There's perhaps some visual similarities, but it would be difficult to reconcile the two versions of the future. And the tone of each film is so different, why would you bother? I do love both all the same, though.
 
Yeah, Brazil is more of an alternate world, one where technology developed differently. The design ethic is the future as imagined by the past -- the way people in the 1940s might've expected things like computers and phones to evolve. So there isn't really a direct throughline from our time to the movie's future, as there is in 12 Monkeys. They just don't fit together, in that sense or any other.
 
And I think that "Information Retrieval" is a brilliantly Orwellian euphemism for a department of torture.

QFT

Brazil is a very haunting film that gets under your skin for days at a time. Don't watch this movie unless you're prepared to be depressed for the next 72 hours or so. (That's a good thing. That means it's working.)

I love so many of the performances in this movie. Bob Hoskins is always a joy. Ian Holm is great fun as the fussy middle manager, much more comedic than we usually see him. And Jonathan Pryce has never been better! I'd like to see him play this kind of role more often, but very few movies are written with this kind of a leading man, sadly.

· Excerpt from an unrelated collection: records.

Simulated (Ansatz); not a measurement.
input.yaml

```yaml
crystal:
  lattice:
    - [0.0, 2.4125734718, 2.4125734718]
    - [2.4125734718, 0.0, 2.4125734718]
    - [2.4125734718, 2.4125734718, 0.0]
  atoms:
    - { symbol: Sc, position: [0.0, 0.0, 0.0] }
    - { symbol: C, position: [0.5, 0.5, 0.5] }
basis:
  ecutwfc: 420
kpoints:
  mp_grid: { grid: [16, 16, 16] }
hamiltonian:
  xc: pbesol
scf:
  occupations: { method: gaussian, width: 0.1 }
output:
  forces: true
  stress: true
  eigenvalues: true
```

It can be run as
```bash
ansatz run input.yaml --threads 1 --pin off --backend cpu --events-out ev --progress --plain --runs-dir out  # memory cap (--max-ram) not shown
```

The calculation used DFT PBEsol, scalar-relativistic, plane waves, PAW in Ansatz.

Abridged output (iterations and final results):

While I think Gilliam is often too much of a scatterbrain that needs to be way reined in by producers, screenwriters, & budget limitations, he does achieve his most incisive work with Brazil. I'd say it's the best thing he's ever done outside of Monty Python.

I consider Brazil to be part of an unofficial trilogy of runaway budget sci-fi movies from the 1980s directed by obsessive, visual directors. The other 2 are Ridley Scott's Blade Runner and David Lynch's Dune.
 
I often find it hard to understand how Gilliam could do this, Munchausen, Fisher King, and 12 Monkeys, and then just sort of fall into a giant pit of fail. I guess I have to chalk it up to his Curse.

Have you seen Tideland from 2005? It's one of my favourite Gilliam movies.
 
Needs to see it again. Haven't seen it in about 10 years, and I think I'd appreciate it more now. Waiting for the blu-ray.
 
Tideland is probably the most disturbing movie I've ever seen. It's not even a horror movie yet it's so CREEPY!